The changes might not stop there. Horford's end-of-season hot streak and sporadic effectiveness throughout the playoffs proved that he can still be a contributor to a good team, but his inability to provide much Giannis deterrence and the late-series disappearance of his shooting also demonstrated why he can't totally be relied on as one anymore, at least not by this team. Tobias and J-Rich both had ultimately solid playoff runs -- and one signature performance each -- but also showed why neither can really be trusted either as offensive creators or knockdown shooters in the team's tightest half-court moments. If it wasn't abundantly clear (and it was) before these playoffs that this starting five simply wasn't built the right way around its two stars, it certainly is now.
There are a lot of questions to be asked about this Sixers team, for sure, but at least the biggest one has now been answered: Can Joel Embiid and Ben Simmons be great (and healthy) together in the playoffs? And if you're looking for silver linings from a third straight second-round exit, the biggest one -- even considering Shake Milton and Matisse Thybulle holding their own in their first taste of playoff ball -- is undoubtedly Embiid and Simmons giving that Q an Usher feat. Lil Jon and Ludacris-sized answer in the affirmative.

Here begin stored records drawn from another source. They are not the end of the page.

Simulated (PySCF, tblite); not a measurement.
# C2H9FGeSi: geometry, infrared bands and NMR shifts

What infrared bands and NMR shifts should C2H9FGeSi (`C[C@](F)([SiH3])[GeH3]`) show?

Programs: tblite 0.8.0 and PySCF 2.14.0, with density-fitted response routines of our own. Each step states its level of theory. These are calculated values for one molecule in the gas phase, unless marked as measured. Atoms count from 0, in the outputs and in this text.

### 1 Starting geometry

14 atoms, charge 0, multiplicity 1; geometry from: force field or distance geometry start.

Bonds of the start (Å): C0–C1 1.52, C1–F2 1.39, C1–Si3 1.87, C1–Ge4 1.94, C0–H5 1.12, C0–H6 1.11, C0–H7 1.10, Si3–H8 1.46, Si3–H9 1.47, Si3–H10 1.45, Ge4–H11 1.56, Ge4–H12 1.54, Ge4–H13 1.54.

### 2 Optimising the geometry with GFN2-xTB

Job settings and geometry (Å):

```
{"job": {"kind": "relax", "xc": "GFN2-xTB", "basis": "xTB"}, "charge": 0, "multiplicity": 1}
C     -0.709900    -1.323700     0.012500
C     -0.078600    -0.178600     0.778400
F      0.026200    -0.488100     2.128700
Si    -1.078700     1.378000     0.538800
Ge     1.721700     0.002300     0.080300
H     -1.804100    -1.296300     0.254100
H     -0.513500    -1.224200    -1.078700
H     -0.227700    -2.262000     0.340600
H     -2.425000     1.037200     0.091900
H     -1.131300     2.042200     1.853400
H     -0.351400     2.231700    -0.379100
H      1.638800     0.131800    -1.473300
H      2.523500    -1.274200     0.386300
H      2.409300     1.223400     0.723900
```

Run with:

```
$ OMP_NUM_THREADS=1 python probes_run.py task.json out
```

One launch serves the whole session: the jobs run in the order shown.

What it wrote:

Even in defeat, this was pretty obviously the best playoff series of Embiid's still-young NBA career. Averaging 31.7 points and 12.5 rebounds, shooting comfortably over 50% for the series, more assists than turnovers... he wasn't quite the one-on-one defensive force we maybe hoped he'd be, though who knows if Bill Russell himself would've been able to hold Giannis Antetokounmpo to under 30 a game in this series. Most importantly, JoJo got through all 13 games of these playoffs (while playing 38 minutes a night) without so much as a stubbed toe or a head rush, as far as we know; even with all the talking points across two series, his health was never one of them. Giannis was obviously still the series MVP, but I don't think anyone outside of him -- and maybe our old quadruple-doinking friend out in L.A., who just dispatched the Rockets in a gentleman's sweep -- has been better than Joel in these playoffs.
And honestly, what we saw from Ben might be even more encouraging. Obviously his playoffs got off to a rocky start with that two-game maybe-holdout -- more details hopefully to come about what actually went on there -- and there were still a couple games where it seemed like he wasn't 100% locked in. But in the most pivotal games against both Miami and Milwaukee, he was pedal-to-the-hardwood, as remorseless and indomitable as we know he can be. His back looks good, and for the most part, so does his jumper -- and even more heartening than his three makes from downtown in these playoffs were the nine attempts (ten if you count that beat-the-clock heave at in the final minute yesterday), and the fact that he took what the defense gave him and rose to the challenge. Undoubtedly there will still be folks trying to trade him for Devonte' Graham in the offseason, but they're running out of even semi-credible arguments as to why.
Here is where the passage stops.